A Tragic Short- Creepin

Here’s to the guy who tried so hard to dance with my roomie when we went to down town Fullerton for her birthday the other Saturday. I am not a fan of down town Fullerton and this weekend did not convince me otherwise, but there was some good entertainment. There we were in bar, and us girls, the usual Fab Five plus a couple more, were dancing on the dance floor while the boyfriends were posted up at the bar keeping an eye on us. As I was looking back from checking where the boys were, I saw him. He was dancing alone, which I guess wouldn’t be so weird except for the fact that he was really alone. He was just grooving all by himself with his long, greasy hair, leather jacket, harem pants, and combat boots. It was quite the ensemble. I noticed this guy getting closer and closer to my roomie, who was pretty tipsy by this point. We could all tell that he wanted to dance with her, but she kept putting her back to him because even slightly intoxicated, her inhibitions told her that this guy was weird. She made it obvious she didn’t want to dance.
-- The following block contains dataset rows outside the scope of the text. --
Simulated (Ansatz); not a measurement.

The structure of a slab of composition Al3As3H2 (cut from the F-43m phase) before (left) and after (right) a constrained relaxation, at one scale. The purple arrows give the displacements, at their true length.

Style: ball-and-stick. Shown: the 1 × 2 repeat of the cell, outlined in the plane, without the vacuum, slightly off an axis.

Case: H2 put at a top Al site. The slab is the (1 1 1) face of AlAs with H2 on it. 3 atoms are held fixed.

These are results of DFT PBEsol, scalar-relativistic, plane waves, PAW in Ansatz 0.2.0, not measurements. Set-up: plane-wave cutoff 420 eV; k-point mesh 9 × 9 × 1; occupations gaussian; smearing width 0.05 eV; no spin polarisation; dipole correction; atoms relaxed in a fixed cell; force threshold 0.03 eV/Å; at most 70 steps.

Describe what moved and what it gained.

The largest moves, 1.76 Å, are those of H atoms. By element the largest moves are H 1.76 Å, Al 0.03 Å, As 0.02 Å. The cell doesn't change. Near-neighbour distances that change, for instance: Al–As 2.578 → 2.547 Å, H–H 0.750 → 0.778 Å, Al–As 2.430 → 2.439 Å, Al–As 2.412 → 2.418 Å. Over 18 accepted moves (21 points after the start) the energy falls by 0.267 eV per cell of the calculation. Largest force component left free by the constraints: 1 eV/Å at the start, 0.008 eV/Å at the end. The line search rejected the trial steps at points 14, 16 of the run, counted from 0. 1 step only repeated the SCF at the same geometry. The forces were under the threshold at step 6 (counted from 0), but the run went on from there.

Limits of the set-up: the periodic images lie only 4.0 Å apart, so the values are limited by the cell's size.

Finally this guy got brave and got in front of my roomie. She didn’t know what to do with this confrontation so she kept dancing. Suddenly he picked her up, put her legs around him, and bent her over and started grinding, conveniently holding her up with his hands under her butt. None of us knew what to do so we just stared. He brought her back up and she looked so shocked and we all started laughing. T being her usual self, pulls her phone out and asked him if he could do it again. With no hesitation he grabs my roomie again and picks her up while T snaps pictures. It had to be the funniest and boldest thing we had seen. We promptly left soon after that leaving the guy behind wondering what he did wrong.